Angel Appel, 22, also a first-year graduate assistant in the Graduate Admissions office, agreed.
“We need their support, but so many graduate students are transient, it is difficult,” Appel said.
Appel is working for a Masters degree in school psychology. She feels disconnected from campus life but as she said, “It is my choice to be. I could stay but I am here enough as it is.”
Taylor also does not feel connected to campus life. However, she enjoys Millersville University as a whole.
“I like it a lot. I have lots of friends, there are interesting professors, and lots of things in the area,” she said.

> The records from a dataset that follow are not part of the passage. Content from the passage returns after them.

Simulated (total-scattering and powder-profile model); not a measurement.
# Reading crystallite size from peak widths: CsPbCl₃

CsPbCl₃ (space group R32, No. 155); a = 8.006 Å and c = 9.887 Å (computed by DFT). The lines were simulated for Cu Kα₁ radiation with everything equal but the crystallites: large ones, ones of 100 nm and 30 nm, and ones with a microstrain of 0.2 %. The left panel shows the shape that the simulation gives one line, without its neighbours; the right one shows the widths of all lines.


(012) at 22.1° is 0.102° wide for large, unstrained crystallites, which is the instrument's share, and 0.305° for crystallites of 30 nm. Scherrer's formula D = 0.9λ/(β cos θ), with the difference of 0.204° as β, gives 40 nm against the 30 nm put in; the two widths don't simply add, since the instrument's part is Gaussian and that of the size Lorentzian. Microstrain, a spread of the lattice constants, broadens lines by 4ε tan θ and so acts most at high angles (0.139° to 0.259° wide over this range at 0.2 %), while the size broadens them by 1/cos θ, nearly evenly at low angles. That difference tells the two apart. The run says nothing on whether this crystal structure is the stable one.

Amanda Tyler, 22, is working on her first semester as a graduate student. She says, “I am not as involved as I was when I was an undergraduate student. I have less time with homework and my job.”
Disconnectedness from campus life is not the case for every graduate student.
Second year student Molly Roach, 24, said, “I feel more involved through my job as a Graduate Assistant, but not a whole lot otherwise. There are no clubs for us and very few events.”
These students also promote and encourage undergraduates to continue their education and get higher degrees.
Tyler said, “I encourage students to become graduate students. It is never a bad thing to have more education under your belt.”
One bonus to becoming a graduate student, as Tyler explained, is the possibility of obtaining a graduate assistantship. The program waives tuition and gives a stipend that is enough to pay for books and housing.
Roach’s reasoning for undergraduates pursuing a higher degree is that they “value higher education. It helps make you more marketable when applying for jobs. My professor said it was worth it, even if you cannot get financial aid or an assistantship.”
“The programs are designed for the working adult,” Roach continued.
“Almost all the classes are in the evening. The earliest classes start at 4 p.m. The trick is to plan everything out and have good time management,” Tyler said.
Taylor said that the Graduate program requires “a narrow focus and to commit more time,” but at the same time, “it is lots of fun.”
Taylor continues, “Unless you have a 100 percent certainty of getting a job it is highly recommended, especially in this economy.”
Appel agreed. “If you feel comfortable with your skills, then go for a job. You can always go back for a degree later on.”
These graduate students are happy to be at Millersville.